Books Read April 2026

Endurance by Alfred Lansing. Classic account of Shackleton's 1914-17 Antarctic expedition, which turned into a desperate fight for survival as practically everything that could go wrong did. I simply wouldn't have gone in the first place.
Don't Burn Anyone at the Stake Today by Naomi Alderman. A brief look at our ongoing "information crisis". Not much to chew on, sadly.
Badenheim, 1939 by Aharon Appelfeld, translated by Dalya Bilu [reread]. Encroaching calamity in a Jewish resort town. Conjures an oblique, dream-like unreality that works to heighten the sense of oncoming horror, and the piteous denial of its victims.

The Lover by Margueritte Duras, translated by Barbara Bray [reread]. I wonder how many people have picked this up expecting a sex romp only to find it's a kind of morose tale of family dysfunction and being a youthful idiot. I had hoped I would enjoy it more this time - my earlier encounter may have been when I was a youthful idiot expecting a sex romp - but it all felt a bit dry and distant, which is not generally how I like my novels, or sex romps for that matter. Maybe that's the point. A novel I find interesting rather than absorbing.
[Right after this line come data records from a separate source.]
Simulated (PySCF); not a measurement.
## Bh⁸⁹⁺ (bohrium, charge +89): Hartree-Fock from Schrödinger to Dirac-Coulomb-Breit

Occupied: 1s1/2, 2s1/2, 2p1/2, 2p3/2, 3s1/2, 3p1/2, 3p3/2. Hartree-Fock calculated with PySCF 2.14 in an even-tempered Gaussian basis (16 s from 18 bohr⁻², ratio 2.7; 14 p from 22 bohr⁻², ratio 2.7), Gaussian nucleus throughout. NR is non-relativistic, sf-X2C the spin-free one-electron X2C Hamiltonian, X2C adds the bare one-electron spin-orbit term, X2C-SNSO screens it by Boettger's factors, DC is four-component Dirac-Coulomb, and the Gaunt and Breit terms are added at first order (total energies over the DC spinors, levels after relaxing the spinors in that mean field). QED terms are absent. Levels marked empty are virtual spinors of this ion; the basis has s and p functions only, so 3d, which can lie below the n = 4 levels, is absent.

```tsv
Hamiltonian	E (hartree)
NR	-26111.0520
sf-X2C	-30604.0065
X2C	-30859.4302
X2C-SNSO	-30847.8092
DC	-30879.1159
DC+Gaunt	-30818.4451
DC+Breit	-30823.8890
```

The Mirror and the Light by Hilary Mantel. A huge book, and at times I did find myself thinking "Mantel's going on a bit, isn't she?" But then I thought: no, let her cook. And in truth it's pretty great all the way through, with the ground slowly and then all at once shifting beneath Cromwell's formerly steady feet. All the qualities of the earlier books are here in abundance, and I closed it feeling satisfied and somewhat bereft.
Talkative Man by R. K. Narayan. My first Narayan and I enjoyed it thoroughly, which is just as well as I own eight or nine of his books. Wry and good humoured.